If the Lord had put a yellow stripe down the backs of the elect, I’d go up and down the street lifting up shirt tails, finding out who had the yellow stripe, and then I’d give them the gospel. But God didn’t do it that way. He told me to preach the gospel to every creature that ‘whosoever will may come.’”

 

                Our job is to let nothing be an excuse for someone to not come to know the LORD. We are to let nothing be a stumbling block. We are to present the information, to present the Word, to share the Gospel and let the Holy Spirit call forth those whom God has deemed.

Romans 8:30, And those whom he predestined he also called, and those whom he called he also justified, and those whom he justified he also glorified.
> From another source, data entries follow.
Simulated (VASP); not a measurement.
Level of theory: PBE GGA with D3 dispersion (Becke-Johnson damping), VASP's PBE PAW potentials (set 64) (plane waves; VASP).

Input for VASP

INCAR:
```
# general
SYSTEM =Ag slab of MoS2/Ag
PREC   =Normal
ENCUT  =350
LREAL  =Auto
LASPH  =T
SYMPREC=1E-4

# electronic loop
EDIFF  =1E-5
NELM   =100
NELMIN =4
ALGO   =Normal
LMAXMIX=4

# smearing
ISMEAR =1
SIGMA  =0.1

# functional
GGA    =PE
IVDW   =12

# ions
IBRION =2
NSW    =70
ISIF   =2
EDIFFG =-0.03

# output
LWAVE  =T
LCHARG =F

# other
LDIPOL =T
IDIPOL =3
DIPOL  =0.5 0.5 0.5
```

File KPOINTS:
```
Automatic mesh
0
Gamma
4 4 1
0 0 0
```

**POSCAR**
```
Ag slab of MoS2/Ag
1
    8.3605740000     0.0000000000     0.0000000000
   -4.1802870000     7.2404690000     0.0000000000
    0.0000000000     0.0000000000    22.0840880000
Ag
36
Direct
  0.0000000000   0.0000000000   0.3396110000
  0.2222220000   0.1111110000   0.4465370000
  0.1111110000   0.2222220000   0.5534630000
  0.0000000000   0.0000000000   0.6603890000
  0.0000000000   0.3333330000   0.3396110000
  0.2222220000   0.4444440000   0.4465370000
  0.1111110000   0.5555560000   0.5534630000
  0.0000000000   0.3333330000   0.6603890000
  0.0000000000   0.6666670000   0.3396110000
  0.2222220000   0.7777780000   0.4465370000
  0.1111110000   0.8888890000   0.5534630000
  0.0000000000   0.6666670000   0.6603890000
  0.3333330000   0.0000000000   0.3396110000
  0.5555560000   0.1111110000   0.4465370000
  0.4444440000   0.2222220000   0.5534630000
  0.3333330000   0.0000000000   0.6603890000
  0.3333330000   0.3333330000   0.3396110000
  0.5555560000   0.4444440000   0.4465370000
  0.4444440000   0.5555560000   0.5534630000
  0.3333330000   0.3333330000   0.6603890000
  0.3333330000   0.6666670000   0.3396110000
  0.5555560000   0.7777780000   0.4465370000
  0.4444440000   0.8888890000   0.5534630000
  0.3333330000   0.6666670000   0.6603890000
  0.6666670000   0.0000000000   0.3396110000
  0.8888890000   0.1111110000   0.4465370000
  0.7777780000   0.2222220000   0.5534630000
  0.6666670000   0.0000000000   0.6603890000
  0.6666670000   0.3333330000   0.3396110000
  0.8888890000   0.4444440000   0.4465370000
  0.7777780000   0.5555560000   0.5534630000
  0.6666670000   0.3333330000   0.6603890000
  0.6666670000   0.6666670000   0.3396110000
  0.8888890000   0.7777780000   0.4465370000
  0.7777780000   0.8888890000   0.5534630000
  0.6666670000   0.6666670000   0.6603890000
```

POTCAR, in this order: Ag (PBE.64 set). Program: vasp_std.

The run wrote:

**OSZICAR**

The eternal glory, as Paul puts it here is 2 Timothy is what we are all waiting for. Its what we have hope in. RC Sproul in his commentary on this verse says:

This glory is the final, complete salvation of the elect in the new order of God. The saints will have resurrection bodies and transformed human natures. They will experience the triumph of Christ over sin and death and know fullness of joy in a life secured for them by Christs death, resurrection and ascension.

Amen?

 

Paul then quotes what is likely and early Christian hymn, reciting a known truth in the early church. He recites:

If we have died with him, we will also live with him;
12 if we endure, we will also reign with him;
if we deny him, he also will deny us;
13 if we are faithless, he remains faithful—

 

                If we die with, if we die to self as he calls us to do. If we kill the sin in our life, as a fruit of our faith and the work of the Holy Spirit. If we repent and believe the Gospel, this all lead to eternal life with Christ, that eternal glory we just mentioned, in the New Heavens and the New Earth.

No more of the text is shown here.